Mainstreaming the Right to Food into sub-national plans and strategies

Project outputs

Training material

The most critical bottlenecks in decentralization are the capacity of local government to comply with an expanding mandate and the awareness and ability of civil society to get involved in district planning, monitor implementation and demand improved services. While stakeholders in each of the three countries have different training needs, they also share common demands. To date, no complete training manual for integrating food security and the right to food at district level exists.

This doesn’t mean that work has to start from scratch. Most of the material developed by FAO can be used, enriched and adapted. Some material however, in particular on accountability or transparency as it relates to food security concerns at district level, has to be developed. As the countries cannot wait until material is finalized, the project will follow a dual approach of developing the material while using prototypes. Towards the end of the project however, a complete training manual should be finalized.

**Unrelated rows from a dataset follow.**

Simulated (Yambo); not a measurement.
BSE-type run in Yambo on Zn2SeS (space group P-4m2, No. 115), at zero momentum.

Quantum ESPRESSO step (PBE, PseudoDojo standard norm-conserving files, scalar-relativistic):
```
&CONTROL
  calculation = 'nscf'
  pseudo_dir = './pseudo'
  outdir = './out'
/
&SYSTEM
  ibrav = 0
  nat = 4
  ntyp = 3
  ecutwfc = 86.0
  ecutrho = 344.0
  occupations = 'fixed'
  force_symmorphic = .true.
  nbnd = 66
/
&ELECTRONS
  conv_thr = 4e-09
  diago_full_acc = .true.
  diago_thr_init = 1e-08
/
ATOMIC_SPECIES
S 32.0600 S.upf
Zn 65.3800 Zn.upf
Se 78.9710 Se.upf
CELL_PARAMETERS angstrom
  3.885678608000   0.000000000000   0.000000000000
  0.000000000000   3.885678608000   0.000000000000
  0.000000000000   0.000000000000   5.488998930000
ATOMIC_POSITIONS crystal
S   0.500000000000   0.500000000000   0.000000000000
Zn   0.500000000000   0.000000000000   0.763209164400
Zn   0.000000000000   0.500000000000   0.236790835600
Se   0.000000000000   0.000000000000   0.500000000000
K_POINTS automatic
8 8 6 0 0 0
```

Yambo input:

In September 2010, district officials attended a 2-week course on “Integration of food security and nutrition into district development plans - Application of good governance practices in Sierra Leone, Uganda and Zanzibar”, jointly organized by FAO and InWEnt (now part of GIZ – Deutsche Gesellschaft für international Zusammenarbeit).

Reference Guide “Integrating the Right to Food”

Decentralization - the transfer of authority and responsibility for public functions from the central government to intermediate and local governments or quasi-independent government organizations and/or the private sector - is a complex multifaceted concept. The way decentralized planning functions and the extent to which food security and nutrition are acknowledged will differ from country to country. The technical assistance provided by FAO thus has to be tailored to the country’s needs. At the same time, there are also communalities and similar needs. A methodological reference guide that builds on the experience of this project and learns from other initiatives is thus dearly needed.

Reference Guide “Empowering Civil Society”

Empowerment involves creating pathways for voices to be heard, and for the poor and hungry to fully participate in the formulation, implementation and monitoring of public policies. Stated more simply, to ensure that the right to food remain a priority on the local government agenda, it is necessary to create an enabled community of active citizens, and informed citizens, along with responsive, accountable, transparent government officials and processes. The project will explore constraints and opportunities of civil society in districts indicated in three countries to extend the boundary of possibilities for civil society as the true stakeholder in development processes and ultimately as the final but most important beneficiary of all development efforts. The reference guide will suggest methods and tools improving civil society involvement in food security policy design, implementation and monitoring.